We have a lot of assemblies at TDChristian. Our Remembrance Day assemblies are always among the most meaningful.

This year's assembly started with Grade 12 student (and air cadet) Greg Hoornweg leading devotions and prayer. Ordinary Seaman Kang Lee, from the Canadian Naval Reserve, who's just starting his military career, spoke to us about his training and more. We also watched some videos, teacher Alice Vanderkooy led us in prayer, we stood for the moment of silence, and sang O Canada accompanied by student Megan Bagg on violin.

For many, the highlight of the assembly was the short speech given by teacher Richard Vanderkloet. Here is what he said:

"We are standing . . . as a sign of respect.

In our culture, we stand for the national anthem, as a sign of respect for our country. We stand when our graduates file out of the auditorium at graduation in June, as a sign of respect to them. We stand in my church when we receive the benediction that ends a worship service, as a sign of respect to our gracious God.

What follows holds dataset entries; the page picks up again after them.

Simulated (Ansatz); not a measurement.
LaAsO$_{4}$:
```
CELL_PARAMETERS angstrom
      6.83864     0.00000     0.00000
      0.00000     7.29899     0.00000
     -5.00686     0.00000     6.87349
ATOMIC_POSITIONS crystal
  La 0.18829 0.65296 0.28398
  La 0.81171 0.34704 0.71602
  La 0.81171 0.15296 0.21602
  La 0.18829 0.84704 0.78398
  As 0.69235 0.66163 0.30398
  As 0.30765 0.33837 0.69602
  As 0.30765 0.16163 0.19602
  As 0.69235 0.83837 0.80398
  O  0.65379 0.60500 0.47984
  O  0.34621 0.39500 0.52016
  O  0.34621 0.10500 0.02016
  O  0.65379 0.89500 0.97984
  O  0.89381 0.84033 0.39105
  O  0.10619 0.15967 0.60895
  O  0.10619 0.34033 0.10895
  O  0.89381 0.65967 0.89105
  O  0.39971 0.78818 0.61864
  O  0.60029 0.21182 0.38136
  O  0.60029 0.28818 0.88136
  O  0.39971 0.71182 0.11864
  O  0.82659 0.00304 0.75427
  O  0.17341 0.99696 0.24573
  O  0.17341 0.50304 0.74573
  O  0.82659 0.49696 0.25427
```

And today, on Remembrance Day, we stand as a sign of respect toward the personnel in our armed forces – those who served in the past and those who serve now; those who died in service and those still living; for Ordinary Seaman Lee and future flight officers such as (our students) Greg Hoornweg and William Peterson.

We also observe 2 minutes of silence – a pause in our busy lives when we consider others instead of ourselves. We are having our 2-minute observance early today so that we could have Ordinary Seaman Lee with us: he has 3 speaking engagements this morning.

At 11 o’clock this morning all the subway trains, all the streetcars, and all the busses of the TTC will stop in their tracks for two minutes. Traffic will be obstructed. People will be late for their appointments. And nobody will mind a bit. Because something bigger than the agendas of our own little lives is present today, and we know it. So, for two minutes, which may seem like an eternity to some of you, we willingly put out of our minds the distractions and preoccupations of our minute-by-minute lives. You may be surprised by how long two minutes is. We reflect on those who have put their lives at the service of others. It’s our recognition that losing our lives in service to others is the only sure way of finding our lives."

The quiet in the room was deafening.